Well, while that might well be, this particular case has more to do with wanting to enjoy the flowering period of one of my favourite plants for as long as possible, unspoiled by the ugly sight of wilted blooms. Campanulas – or bellflowers - do not wilt well, aesthetically speaking. A reason why it might not be a good idea to have too many of them in a small plot. But, as I said, campanulas are amongst my absolute favourites and I would not want to be without them. So in order to keep things looking good I cut most faded flowers off immediately. One by one. Obviously, I have more spare time than is good for me. Yet one of the few advantages of gardening in a tight space is having a limited number of plants so you can tend to them individually: I have, after all, only two bowls full of the above mentioned C. cochleariifolias.
I know. Why plant them if you don’t even have a good spot and space for them? There’s no rational explanation I’m afraid. It is greediness that made me buy all these campanulas in the first place because I adore them and wanted their company. And now I try to keep them alive, promising them that one distant day – if they hold out for that long – I’ll set them free in a proper border. Poor things, I really hope they keep faith in me!
So here comes my campanula list:
I have a very sentimental attachment to Fairies’ Thimbles: my grandfather used to grow them as edging along both sides of the main path in his garden. As a child I was fascinated (and still am) by their perfect miniature bell shape and graceful daintiness. However, I quickly, if disappointedly, learned that you can’t really preserve them by pressing. For one thing, the shape isn’t half as pretty in 2 D (two dimensions). Far worse though: they don’t keep their colour! Rather than a lovely blue or white, you’ll be left with a transparent, slightly brownish or bluish shadow of the flower. That, by the way, seems to be the case with many if not most campanulas. Best to enjoy them alive, then.
Then I have a pot with Campanula barbata. It is tempting to link the Latin “barbata” to the German word “Bart” – beard – and I am sure the connection is there since this campanula, flowers and all, is hairy. It is fascinating to observe a bumblebee crawling into a bloom, barely bigger than the insect itself, and then for it to re-emerge and wipe its big equally hairy bum while sitting on such an unsteady, perilously bending seat.
Walking around in the neighbourhood, I often come across another campanula – especially in slightly neglected front gardens. It is Campanula poscharskyana and much as I try, I fear I’ll never remember its name by heart. Notwithstanding this, it is a creeper with flat star-like flowers that clings to walls and romps in crevices. I’m sure it can get out of hand fairly easily as it is decidedly rampant, has such long shoots and puts down roots wherever these shoots find a tiny suitable crack to hang on to.

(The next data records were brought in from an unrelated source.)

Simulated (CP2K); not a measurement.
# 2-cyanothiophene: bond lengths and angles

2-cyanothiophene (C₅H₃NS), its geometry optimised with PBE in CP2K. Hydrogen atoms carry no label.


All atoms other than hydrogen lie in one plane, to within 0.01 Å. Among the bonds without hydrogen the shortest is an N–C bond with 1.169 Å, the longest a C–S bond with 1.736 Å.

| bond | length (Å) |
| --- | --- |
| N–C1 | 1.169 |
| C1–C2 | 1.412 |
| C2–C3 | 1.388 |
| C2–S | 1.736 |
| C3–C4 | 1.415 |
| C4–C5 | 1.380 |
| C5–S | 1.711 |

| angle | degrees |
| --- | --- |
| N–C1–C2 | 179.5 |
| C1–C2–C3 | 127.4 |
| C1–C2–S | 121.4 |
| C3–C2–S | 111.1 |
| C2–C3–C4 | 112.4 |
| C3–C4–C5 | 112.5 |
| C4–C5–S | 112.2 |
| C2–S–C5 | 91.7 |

As I do not have a wall with cracks in and am too nervous to let it loose elsewhere in the garden, I keep one plant in a shallow pot – albeit not the usual purple-blue one but a variety called “E.H.Frost” with milky-white flowers. Also, its leaves seem paler than those in my neighbours’ gardens – but that may have to do with depletion of nutrients in the pot rather than it being a “natural” feature. I feel pretty guilty about it, it reminds me of cheetahs or eagles kept in zoo enclosures: poor creatures with no room to run or soar as they were meant to by Mother Nature
In a similar vein, there is Campanula portenschlagiana, only marginally easier to remember but prettier in my eyes: I like my bellflowers to be bell-shaped. (Although, to be precise, these are more funnel- than bell-shaped). It used to be called C. muralis because this plant, too, grows and looks great in wall crevices etc. – like a mural perhaps. Lewis and Lynch describe it as “one of the menaces among campanulas” because it has not just “long questing stems reaching out to cover the ground” but “more reaching out below the surface of the soil in quest of fresh territory”. But they immediately qualify their harsh verdict by adding “although the runners do quest far, in a more open situation they are not at all hard to control by just pulling them out; only in a neglected situation will they spread menacingly”. Somewhere I have read it described as “the most charming weed in the world”.
I have mine in a container, shading the foot of Clematis tex. ‘Princess Diana’ and very decoratively hanging over its rim. Each year there are masses of deep lavender blooms. So many in fact that you can hardly spot any leaves. When spent, you simply pull off the flowering stems that grow from the rosettes and it looks all tidy again. Usually you get more blooms a little later.